BY JAMES WERNICKE
“I can see no reason why Los Alamos alone should retain its wartime status as a government-owned and managed community. Our way of life is not the normal American way of life. Where else is housing assigned on the basis of salary and length of employment? Where else is one’s choice of home dependent upon his employer’s rules and not upon his own desires and abilities? … It is not the way of independence and free enterprise.” – Norris Bradbury
Last night, Los Alamos County Council voted 4-3 against a minimum wage increase. While the intent was to make it easier for hard-working people to be able to afford to live in Los Alamos, it would impose too much strain on local businesses that already face significant economic challenges, driving them out of business and hurting minimum wage workers (and tax revenues) instead of helping them. On the one hand, it is great that the Council is holding to their commitment to support local businesses. On the other hand, we still have an affordability crisis to solve.
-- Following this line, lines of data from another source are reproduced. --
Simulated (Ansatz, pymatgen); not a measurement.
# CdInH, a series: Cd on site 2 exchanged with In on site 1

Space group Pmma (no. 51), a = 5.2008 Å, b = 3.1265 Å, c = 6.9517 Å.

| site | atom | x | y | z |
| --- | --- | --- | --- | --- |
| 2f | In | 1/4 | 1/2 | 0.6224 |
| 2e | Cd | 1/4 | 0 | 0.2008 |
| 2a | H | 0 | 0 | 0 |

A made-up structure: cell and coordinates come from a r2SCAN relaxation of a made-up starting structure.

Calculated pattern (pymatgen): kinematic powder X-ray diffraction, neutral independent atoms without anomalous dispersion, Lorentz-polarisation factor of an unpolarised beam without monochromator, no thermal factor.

We need not increase wages if we can lower costs of living, of which rents are the most dominant. One interesting idea is Land Value Tax (LVT). LVT was a popular idea in the 19th century thanks to the economist Henry George and his work “Progress and Poverty”. He argued that the value of real estate in constrained areas is mostly determined by the location and what’s around it – like schools, businesses, public infrastructure, and nature – not the buildings or other improvements. In other words, the value of land is earned by society, not the landowner. George championed LVT as an equitable way to redistribute land value to the society that earned it, using it to reduce economic inequality and promote fairer community development. Today, Georgism is regaining popularity in places like Chicago to combat the blight.
LVT shifts the focus from taxing buildings or improvements, which can discourage productive use, to taxing the land itself. Land value is defined as the maximum amount someone is willing to rent the unimproved land for, i.e. its productive potential. This means a plot of land is taxed the same whether it’s sitting empty or has a skyscraper on it. The beauty of George’s idea is that it encourages landowners to use land productively, such as building new housing and revitalizing blighted areas to meet demand and help with affordability. It can even mean protecting an area from development if that is what a community truly values. It also encourages county planning departments to work with developers because they also benefit when land is productively used.
Given that nearly 100% of land value in Los Alamos is earned by the community, compensating the public with nearly 100% of the value makes sense. What’s incredible is that there is so much value in land and LVT works so efficiently and effectively to capture it that even a modest LVT could generate more revenue than ALL OTHER TAXES COMBINED. This is partly because current taxes discourage productivity and can be passed on to the consumer. Because the supply of land cannot change, a tax cannot discourage its production and landlords cannot simply pass the tax on to their tenants. Additionally, one cannot hide their land assets in an offshore accout. Who is taxed how much is as transparent as property records.
While the minimum wage didn’t get increased, the principles laid out by Henry George offer us an alternative solution to our affordability crisis. By looking at LVT, we might find a way to ease the cost of living in Los Alamos without putting more pressure on small businesses. It’s a different route, but one that might lead us to a more balanced solution for everyone involved.